An Austin-based nonprofit with ties to activists arrested in the past for targeting legislators in other states has collected hundreds of hours of secretly recorded video footage of Texas lawmakers to use against them in the upcoming election cycle, a representative from the group confirmed Tuesday.

The undercover video campaign represents a new front by conservative groups to target moderate Republicans and tilt the Texas Legislature further to the right.

Several House Republican lawmakers already have expressed concerns with some of the group’s tactics, saying they aggressively were approached last week – inside and outside the Capitol – by men who used hidden cameras to secretly videotape a series of encounters that has raised alarms for Capitol security.

John Beria, spokesman for Austin-based nonprofit the American Phoenix Foundation, said the group has 16 staffers working on the project and has amassed more than 800 hours of covert footage of lawmakers, including “guys confessing to pretty serious criminal acts.”

The group intends to begin releasing the information in the next several weeks and months, a key time frame as the legislative session comes to an end and lawmakers begin to plot for the primary season.
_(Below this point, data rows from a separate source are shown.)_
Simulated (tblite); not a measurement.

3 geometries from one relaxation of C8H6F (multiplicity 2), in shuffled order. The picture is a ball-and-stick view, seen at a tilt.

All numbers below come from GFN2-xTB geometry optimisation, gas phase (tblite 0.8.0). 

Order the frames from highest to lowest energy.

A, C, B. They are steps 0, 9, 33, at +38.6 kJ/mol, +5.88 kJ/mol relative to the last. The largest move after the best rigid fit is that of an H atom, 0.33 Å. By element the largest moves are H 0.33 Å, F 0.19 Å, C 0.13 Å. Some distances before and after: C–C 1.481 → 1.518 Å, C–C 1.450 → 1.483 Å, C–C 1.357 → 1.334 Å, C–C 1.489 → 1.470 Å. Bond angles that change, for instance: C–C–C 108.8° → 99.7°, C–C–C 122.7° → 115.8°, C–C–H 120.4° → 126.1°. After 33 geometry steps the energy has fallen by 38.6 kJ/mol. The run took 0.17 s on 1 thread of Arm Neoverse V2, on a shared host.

“We’re going for the people who are notorious in some of their actions. And so the people who are doing the shady business deals and the people who are doing the nefarious things around town, those are the people we spend our time on,” Beria said.

Last week’s encounters at the Capitol were described by lawmakers as attempts to provoke responses on hot-button policy issues, along with questions about Republican House Speaker Joe Straus, a consistent target of criticism in tea party circles.